A smaller win than expected, and some ideas.

performance

lua

Author

Carlos

Published

February 18, 2025

The change in commit 0f38bf1 merged a filter but produced smaller wins than I expected.

The portion of the code that takes a long time to run is likely to be the Blocks filter.

updates

12:00PM

Talking with Christophe, we’ve identified that this Blocks filter is no longer necessary, and we’ll remove it.

12:48PM

Removing the entire astpipeline_process_tables filter doesn’t always yield a performance win?! The only theory I have for this phenomenon for now is that this is the first filter that is ever executed against the AST and there might be some FFI overhead in touching the nodes.

1:15PM

the stripNotes() functionality in normalize.lua appears to take a fairly long time. Let’s try to remove it.

1:45PM

This worked - we’re now at 12.2% overall improvement since starting perf work.

6:30PM

After rescaling the plot of measured filter time to seconds, I noticed that it registered a grand total of 28.18634 seconds when the wall time of rendering quarto-web was 153 seconds.

This is a bit of a mystery when we take into account that Pandoc is presumably taking over half the time of the website rendering; is filtering less than a third of the total Pandoc time??

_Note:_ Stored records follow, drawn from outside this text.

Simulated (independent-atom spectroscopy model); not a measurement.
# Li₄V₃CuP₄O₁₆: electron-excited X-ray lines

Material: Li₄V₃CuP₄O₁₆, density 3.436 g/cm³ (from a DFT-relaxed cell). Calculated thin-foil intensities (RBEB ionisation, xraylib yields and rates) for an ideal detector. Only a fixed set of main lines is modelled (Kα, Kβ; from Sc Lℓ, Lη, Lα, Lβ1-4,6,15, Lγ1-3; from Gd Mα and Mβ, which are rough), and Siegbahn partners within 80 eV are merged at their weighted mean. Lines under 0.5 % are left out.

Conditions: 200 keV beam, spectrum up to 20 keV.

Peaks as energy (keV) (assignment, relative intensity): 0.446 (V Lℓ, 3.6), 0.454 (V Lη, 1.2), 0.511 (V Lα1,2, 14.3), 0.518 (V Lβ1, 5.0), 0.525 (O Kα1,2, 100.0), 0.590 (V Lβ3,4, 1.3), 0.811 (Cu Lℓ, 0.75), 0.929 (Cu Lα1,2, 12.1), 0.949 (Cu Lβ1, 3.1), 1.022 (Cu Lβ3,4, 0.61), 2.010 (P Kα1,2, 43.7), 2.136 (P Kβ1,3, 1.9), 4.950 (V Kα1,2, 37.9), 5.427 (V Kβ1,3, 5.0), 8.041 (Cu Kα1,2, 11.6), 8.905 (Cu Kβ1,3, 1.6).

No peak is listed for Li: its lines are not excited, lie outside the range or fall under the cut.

So I ran the following experiment: I commented out all of the filters in Quarto and ran quarto render on quarto-web. The output is of course broken, but the total run-time was 126.5 seconds. 153 - 126 = 27, which is perfectly consistent with the 28.18s amount.

So maybe yes, the Pandoc runtime is not due to filters so much anymore.

I then went one step further and forced Pandoc to emit an empty document. The total runtime now is 117.3s. So the combined runtime of the HTML writer and (some of the) postprocessors is about 9.2s.

From there, I then changed the reader to not produce any input. The total runtime now was 83.6s. So the reader (in between readqmd and the markdown reading) is taking 33.7s, more than the filters themselves!

LOOK INTO THIS: Weirdly, blog posts still take a half second or so to render per post.

After that, I removed all of the import() calls. That brought the runtime to 77.7s. So loading the Lua files takes 5.9s.

After some more iterations of this “ablation” process, I got the following figures:

Pandoc: 76.9s (49.8%)
- filters: 28.1s (18.1%)
- reading: 33.7s (21.7%)
  - readqmd: 13.8s ( 8.9%)
  - parsing: 19.9s (12.8%)
- writing: 9.2s ( 5.9%)
- loading Lua: 5.9s ( 3.8%)
non-Pandoc: 77.7s (50.2%)
total: 154.6s

The total time under this accounting is 154.6s, which is pretty close to the previous total measurement of 156.3s.